In this blog we will discuss about how we can analyze the PSSDIAG logs without using SQLnexus tool. In this post I will talk in reference to my blog on troubleshooting high CPU issues. Please make sure you open it while reading this blog because I have followed the same steps to analyze the PSSDIAG.
After installing and configuring the PSSDIAG as mentioned in my blog post, here are the next steps we have to follow.
After configuring the PSSDIAG , you will get a cab named pssd.cab in the chosen location:
Please make sure the cab is saved in some folder because we will have to extract files and it will become easier to manage .
Here is how it will look when the files are extracted:
Before running the PSSDIAG data collection , we have to make sure that the issue is happening or going to happen and we will have to capture the logs for at least 5-10 minutes “whilst” the issue is happening. It will help us to get enough data for analysis.
To start the PSSDIAG we have to double click the PSSDIAG.cmd and it will look like :
Once you see the below text in the command prompt , that means now the PSSDIAG collection process has started.
Below is the scenario of high CPU for which I had collected the PSSDIAG logs.
Now lets look at the collected logs in the folder named “output” which will be created in the same location from where pssdiag.cmd was run.

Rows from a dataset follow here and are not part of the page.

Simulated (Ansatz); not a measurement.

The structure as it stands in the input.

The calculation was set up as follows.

The output folder will look like:
There will be lots of files in the output and I will discuss about the major files which will help us to find out the cause of high CPU. I will follow my blog on troubleshooting high CPU issues step by step to troubleshoot.
Step 1: – When you see high CPU utilization on the server check in task manager, which process is consuming high CPU. If it’s SQL server then open Perfmon and add the counter for Processor: % Privileged time, % Processor time and %user time
If you see the %privileged time to be high like hovering around 40% and above then it could be some driver issue. To troubleshoot these kinds of issues you could try:
Using Xperf: – http://blogs.msdn.com/b/ntdebugging/archive/2010/03/22/using-xperf-to-root-cause-cpu-consumption.aspx — Video; http://msdn.microsoft.com/en-us/performance/cc709422
If it’s user time which is high then find the process which is consuming high CPU.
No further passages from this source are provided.